Working Papers
Presentations: Inter-Finance PhD Seminar, 89th Annual Meetings of the Midwest Economics Association, Federal Reserve Board Financial StabilityWorkshop, UCLA Anderson Finance Ph.D. Seminar, UCLA Macro Reading Group
Abstract: Private debt lenders, non-bank intermediaries that lend directly to firms, have grown rapidly over the last few decades, playing an increasingly important role in the global provision of credit to corporations. Through a structural principle-agent model, the paper explains the determinants for the rise of private debt and its segmentation in the corporate loan market in the context of the overall evolution of firm lending since the Great Financial Crisis. It argues based on developed theoretical propositions that private debt lenders finance firms that have a size between those of direct bank lending and syndicated lending due to both limitations in accessing syndicated markets due to firm moral hazard concerns and bank marginal costs associated with balance sheet lending. Through a calibration of the model, the paper shows that the joint increase in these margins can explain both the rise of private debt and the evolution of the distribution of loan and firm sizes to which each of these lenders has provided liquidity services since the Great Financial Crisis.

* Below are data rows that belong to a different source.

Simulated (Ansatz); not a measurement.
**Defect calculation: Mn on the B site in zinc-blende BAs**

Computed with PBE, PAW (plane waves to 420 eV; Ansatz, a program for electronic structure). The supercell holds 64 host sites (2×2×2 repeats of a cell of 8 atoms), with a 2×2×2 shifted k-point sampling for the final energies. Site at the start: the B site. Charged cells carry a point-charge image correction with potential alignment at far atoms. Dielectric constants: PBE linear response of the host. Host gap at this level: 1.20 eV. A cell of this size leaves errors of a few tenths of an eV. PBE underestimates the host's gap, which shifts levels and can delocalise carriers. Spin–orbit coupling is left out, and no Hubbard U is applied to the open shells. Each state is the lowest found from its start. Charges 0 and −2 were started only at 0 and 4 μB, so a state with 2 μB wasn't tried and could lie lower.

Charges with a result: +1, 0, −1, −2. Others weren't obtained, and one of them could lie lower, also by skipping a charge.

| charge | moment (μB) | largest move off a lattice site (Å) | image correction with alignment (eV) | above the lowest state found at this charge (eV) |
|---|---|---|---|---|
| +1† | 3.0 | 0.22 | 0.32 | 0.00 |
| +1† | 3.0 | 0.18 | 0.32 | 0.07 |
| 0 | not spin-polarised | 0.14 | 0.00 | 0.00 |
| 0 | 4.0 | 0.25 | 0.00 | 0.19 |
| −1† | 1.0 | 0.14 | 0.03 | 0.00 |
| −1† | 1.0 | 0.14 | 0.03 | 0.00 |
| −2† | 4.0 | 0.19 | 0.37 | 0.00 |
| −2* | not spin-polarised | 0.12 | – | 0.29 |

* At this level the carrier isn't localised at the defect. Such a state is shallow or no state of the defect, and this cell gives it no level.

with Saki Bigio and Ali Haider Ismail
Presentations: Bank of Canada’s Summer Workshop on Money, Banking, Payments and Finance, UCLA Macro Reading Group
Abstract: We revisit the Friedman-Schwartz vs. Tobin debate about the Federal Reserve's role in the Great Depression by using modern econometric and quantitative-modeling tools. We calibrate a general equilibrium model with a banking sector and an interbank market, building off Bianchi and Bigio (2022). Our model offers novel contributions to the literature through its banking-focused approach that interconnects money, credit, and output. This framework allows us to leverage aggregate banking data from the era, including interbank rates, to examine the Federal Reserve's policy pass-through into the aggregate economy. The model allows us to weigh the relative importance of various shocks affecting banks and the economy during the period. It is well-suited for conducting counterfactual analyses of policies proposed in Friedman and Schwartz's "A Monetary History of the United States, 1867-1960," particularly an expansion of discount window lending, while accounting for the constraints imposed by the gold standard.
Works in Progress
with Theodore Naff, under Census Bureau Project #3106
Presentations: Ares Research Workshop, Census Center for Economic Studies Research Workshop, Federal Reserve Board Financial Stability Workshop, FSRDC Annual Conference
Abstract: Since the Global Financial Crisis, private credit has emerged as the fastest-growing source of corporate financing in the United States. Despite this rise in prominence, the effect of private credit on firm-level real outcomes and innovation remains empirically underexplored as well as theoretically ambiguous because of the potential similarity with other forms of firm financing. This study aims to empirically estimate and theoretically model private credit’s impact on firm dynamics and reassess the broader question of capital structure impacts on real firm outcomes. To observe these effects, we identify firms receiving private credit in Preqin and Pitchbook then merge this set of firms with U.S. census micro-data to examine their outcomes. Our novel database provides transparency into over 17,000 private credit borrowers, showing they are typically mature, small-to medium-sized firms in intangible-intensive industries. We then employ an identification strategy that involves a difference-in-differences comparison between treated firms receiving private credit and a matched synthetic control group of the entirety of U.S. firms that are untreated. Our findings show that after receiving private credit financing for the first time, firm employment rises, especially for private equity-sponsored firms, while pay per worker declines. Innovation also increases post-treatment, reflected in higher patent grants.
with Anand Systla
Abstract: Paper provides a comprehensive summary of how private debt lenders are structured, their typical loan and firm profile as well as their performance. It also provides context for the broader corporate lending environment and how private debt compares and has emerged in this environment. Gaining a thorough understanding of the private debt market is key to fully understanding the complete effects of macroprudential bank regulations, changing firm financing behavior and overall macroeconomic stability.